…but someone does, and the focus of today’s blog is the always controversial ownership of the New York Mets—Fred Wilpon and Saul Katz—and the importance of transparency in sports.
First off I wanted to extend my congratulations to Mets fans for the re-signing of David Wright. He is a once in a generation type of player for the Mets, and now should finish his career in Queens.
Back on topic; it is well documented that Mets ownership put a lot of their eggs in the Bernie Madoff basket. The team lost considerable money in Madoff’s Ponzi scheme, and ended up having pay an additional $162 million to the victims of Madoff as part of a settlement.
This money, on top of Money actually lost to Madoff, left the Mets ownership strapped for cash. In order to provide money needed for player contracts and day-to-day operations, the Mets sold minority shares to various wealthy investors.
One such investor was James McCann, the founder of 1-800-Flowers. In a NYT article today, we see some interesting facts about 1-800-Flowers. It seems the company willingly defrauded their consumers, selling information to 3rd party advertisers which created a worthless rewards club, charging customers a monthly fee.
1-800-Flowers has been paid $10 million by the 3rd party advertiser, so who knows how much money the actual defrauding party secured. “The company [1-800-Flowers] paid the $325,000 settlement, and the money was to be used for consumer education, redress, and the costs and fees of the investigation. “ When you can net 9 + million dollars after being caught and found guilty of defrauding customers, clearly something is wrong.
Ultimately, this is an issue of ethics in Baseball. Do we want to hold everyone in baseball to a high standard? Pete Rose, the all time hits leader, is banned from baseball’s Hall of Fame for betting on games he was a part of. Barry Bonds and Roger Clemens, two of baseball statistically most successful players, recently lost their first H.O.F bids due to the PED issue.

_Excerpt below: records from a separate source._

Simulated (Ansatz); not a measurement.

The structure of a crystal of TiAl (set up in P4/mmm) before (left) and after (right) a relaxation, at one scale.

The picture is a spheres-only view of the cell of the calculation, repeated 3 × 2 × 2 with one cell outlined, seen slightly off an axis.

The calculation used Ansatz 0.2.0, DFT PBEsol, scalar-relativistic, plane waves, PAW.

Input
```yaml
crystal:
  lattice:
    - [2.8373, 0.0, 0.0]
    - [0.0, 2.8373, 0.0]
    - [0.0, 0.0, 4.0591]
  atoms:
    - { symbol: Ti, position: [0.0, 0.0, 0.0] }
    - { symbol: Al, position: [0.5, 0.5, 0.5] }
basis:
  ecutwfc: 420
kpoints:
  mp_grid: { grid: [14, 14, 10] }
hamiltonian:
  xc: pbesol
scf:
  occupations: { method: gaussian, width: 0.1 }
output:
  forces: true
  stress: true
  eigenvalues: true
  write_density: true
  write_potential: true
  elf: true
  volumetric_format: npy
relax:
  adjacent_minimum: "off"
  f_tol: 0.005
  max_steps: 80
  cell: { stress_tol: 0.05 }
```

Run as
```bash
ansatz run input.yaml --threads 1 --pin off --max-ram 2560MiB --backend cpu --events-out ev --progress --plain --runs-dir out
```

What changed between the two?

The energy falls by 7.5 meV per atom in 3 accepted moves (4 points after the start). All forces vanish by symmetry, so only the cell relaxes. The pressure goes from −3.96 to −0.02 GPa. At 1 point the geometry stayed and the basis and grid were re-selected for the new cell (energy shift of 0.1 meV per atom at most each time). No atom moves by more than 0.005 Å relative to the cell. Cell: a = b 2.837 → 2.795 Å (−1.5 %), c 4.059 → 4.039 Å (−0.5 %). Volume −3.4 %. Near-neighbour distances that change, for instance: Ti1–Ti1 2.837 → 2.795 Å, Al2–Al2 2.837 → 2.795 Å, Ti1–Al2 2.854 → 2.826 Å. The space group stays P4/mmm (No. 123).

Is where player’s money comes from even important? As a fan, would you have an issue knowing your team’s ownership got the money they used to pay your new favorite star player by illegitimate means? It is often argued that corporate philosophy comes from the top down. If those highest up use questionable business practices, does this trickle down to the coaches and players? Sports are entertainment, but they are also big businesses, how should their finances be monitored?
Players are increasingly in the spotlight. The MLB players union is talking with the league about expanding random in-season PED testing to ensure transparency in MLB. Do you believe that upper management in sports should be held to similar high standards that players seem to be facing? Can a league realistically be expected to monitor where a team’s money comes from?
Does any of this even matter to the average fan, or is it all a very far second to the on the field product you team rolls out? Let’s get some discussion going here fellas!
December 4, 2012 at 11:49 am
I think there already are some checks on who can own a professional sports team in place, but they appear to be amorphous. In 2009, Jim Balsillie’s purchase of the Phoenix Coyotes was rejected by the NHL. The NHL deputy commissioner stated in an email that Balsillie’s application was rejected under bylaw 35 of the league’s constitution. The section states the league may reject potential owners if they are not of “good character and integrity” and also for financial reasons. Basillie angrily fired back, accusing the NHL of long allowing convicted criminals to hold ownership positions- including Oilers owner Eugene Melnyk, who had settled a securities fraud investigation with SEC and Canadian authorities.
In 2009, the NFL rejected Rush Limbaugh’s bid to become an owner of the St. Louis Rams, mainly based on his right-wing, quasi-racist propaganda.
So, there is some oversight, but some “unsavory” characters do get to become owners. There don’t seem to be any hard and fast rules- e.g. one lawsuit, SEC proceeding, racially insensitive rant, and your out? That’s probably good, because teams actually need the money that new ownership brings in. Basillie’s rejection by the NHL may have had as much to do with his plans to move the team, and the presence of suitors preferred by the NHL, as it had to do with any vague issues with his moral character. Would Limbaugh have been approved by the NFL if he had said Donovan McNabb was underrated because he’s black, instead of overrated? Apparently, potential owners are judged not just on past legal proceedings, but a combination of other social, political, etc. factors. Most people who are successful enough to afford ownership of a franchise probably have some dirt on them if you dig deep enough. Let’s just let the current vetting committees do their thing, so teams are not deprived of the possibly tainted money they need.
And it wouldn’t matter if the Mets coffers were suddenly infused with the Gaddafi’s hidden billions, they will still suck next year.